Page MenuHomePhabricator

the bounce_records table in x1 wikishared has latin1 encoding
Closed, ResolvedPublic

Description

We discovered while creating tables on the wikishared database of the x1 cluster that the default encoding was set to latin1. Probably as a consequence, the tables has the latin1 enconding:

MariaDB [wikishared]> SHOW CREATE TABLE bounce_records\G
*************************** 1. row ***************************
       Table: bounce_records
Create Table: CREATE TABLE `bounce_records` (
  `br_id` int(10) unsigned NOT NULL AUTO_INCREMENT,
  `br_user_email` varchar(255) NOT NULL,
  `br_timestamp` varbinary(14) NOT NULL,
  `br_reason` varchar(255) NOT NULL,
  PRIMARY KEY (`br_id`),
  KEY `br_mail_timestamp` (`br_user_email`(50),`br_timestamp`),
  KEY `br_timestamp` (`br_timestamp`)
) ENGINE=InnoDB AUTO_INCREMENT=230015 DEFAULT CHARSET=latin1

This means that the table will not be able to hold utf8-only characters, or worse, fail silently. Wiki standar for WMF tables is to set them in binary collation, and let the software handle the encoding.
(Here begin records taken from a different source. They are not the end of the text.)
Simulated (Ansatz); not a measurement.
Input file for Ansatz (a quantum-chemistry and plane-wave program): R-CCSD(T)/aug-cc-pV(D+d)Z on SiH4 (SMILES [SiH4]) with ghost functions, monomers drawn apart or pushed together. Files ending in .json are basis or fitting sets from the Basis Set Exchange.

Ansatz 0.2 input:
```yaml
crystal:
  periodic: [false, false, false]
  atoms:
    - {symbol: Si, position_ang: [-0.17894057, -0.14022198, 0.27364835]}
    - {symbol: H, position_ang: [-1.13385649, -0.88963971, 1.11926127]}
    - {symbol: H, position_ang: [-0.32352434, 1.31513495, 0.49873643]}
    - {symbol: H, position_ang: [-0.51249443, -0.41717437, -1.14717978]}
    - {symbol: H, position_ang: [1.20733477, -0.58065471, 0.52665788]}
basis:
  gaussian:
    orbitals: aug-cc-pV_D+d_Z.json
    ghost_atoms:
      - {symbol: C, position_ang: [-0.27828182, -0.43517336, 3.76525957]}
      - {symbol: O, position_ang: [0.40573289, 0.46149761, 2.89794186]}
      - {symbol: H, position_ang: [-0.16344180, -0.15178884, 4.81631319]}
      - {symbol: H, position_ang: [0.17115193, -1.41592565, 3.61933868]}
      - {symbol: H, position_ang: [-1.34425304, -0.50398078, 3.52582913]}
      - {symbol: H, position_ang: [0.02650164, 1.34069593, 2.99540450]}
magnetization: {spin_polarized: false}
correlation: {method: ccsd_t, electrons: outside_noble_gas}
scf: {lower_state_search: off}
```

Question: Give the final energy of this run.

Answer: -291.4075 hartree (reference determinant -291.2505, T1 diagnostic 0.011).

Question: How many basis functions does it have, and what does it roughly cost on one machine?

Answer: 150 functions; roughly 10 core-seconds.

We changed the configuration of wikishared database to be binary, but we didn't touch the table: T111333

Let me know what to do with it, convert it? leave it as is?

Event Timeline

jcrespo raised the priority of this task from to Needs Triage.
jcrespo updated the task description. (Show Details)
jcrespo subscribed.

I dont think it will affect the tables, but let me add in people who where in the development to figure this one out

It does affect the table, because it has two varchar fields (br_reason and br_user_email), plus it could affect extra fields added. It does not affect the br_timestamp field.

Lets convert it to binary. It definitely wasn't intentional that it was created using latin1.

From my quick read of Sanitizer::validateEmail(), we should not have any unicode characters in the br_user_email field. It might be possible for br_reason to have them.

Lets convert it to binary. It definitely wasn't intentional that it was created using latin1.

@jcrespo Can you add this to your TODO list to convert this table please?

Presumably:

ALTER TABLE bounce_records CONVERT TO CHARACTER SET binary;
jcrespo triaged this task as Medium priority.
jcrespo moved this task from Blocked external/Not db team to Backlog on the DBA board.
jcrespo set Security to None.

@Ready I hope you understand that it is not as easy as executing 1 command.

I've performed the schema change:

MariaDB [wikishared]> SHOW CREATE TABLE bounce_records\G
*************************** 1. row ***************************
       Table: bounce_records
Create Table: CREATE TABLE `bounce_records` (
  `br_id` int(10) unsigned NOT NULL AUTO_INCREMENT,
  `br_user_email` varbinary(255) NOT NULL,
  `br_timestamp` varbinary(14) NOT NULL,
  `br_reason` varbinary(255) NOT NULL,
  PRIMARY KEY (`br_id`),
  KEY `br_mail_timestamp` (`br_user_email`(50),`br_timestamp`),
  KEY `br_timestamp` (`br_timestamp`)
) ENGINE=InnoDB AUTO_INCREMENT=236735 DEFAULT CHARSET=binary
1 row in set (0.00 sec)

Please check the new definition of wikishared.bounce_records, update your code and validate that it is still compatible.

I made some heuristics so that no previous records would be affected:

MariaDB [wikishared]> SELECT max(length(br_user_email)) FROM bounce_records;
+----------------------------+
| max(length(br_user_email)) |
+----------------------------+
|                         62 |
+----------------------------+
1 row in set (0.04 sec)

MariaDB [wikishared]> SELECT max(char_length(br_user_email)) FROM bounce_records;
+---------------------------------+
| max(char_length(br_user_email)) |
+---------------------------------+
|                              62 |
+---------------------------------+
1 row in set (0.01 sec)

MariaDB [wikishared]> SELECT max(length(br_reason)) FROM bounce_records;
+------------------------+
| max(length(br_reason)) |
+------------------------+
|                     84 |
+------------------------+
1 row in set (0.01 sec)

MariaDB [wikishared]> SELECT max(char_length(br_reason)) FROM bounce_records;
+-----------------------------+
| max(char_length(br_reason)) |
+-----------------------------+
|                          84 |
+-----------------------------+
1 row in set (0.00 sec)

But the application is the one resposible for future records. Close when ok with it.

Resolved as per lack of feedback after work was done.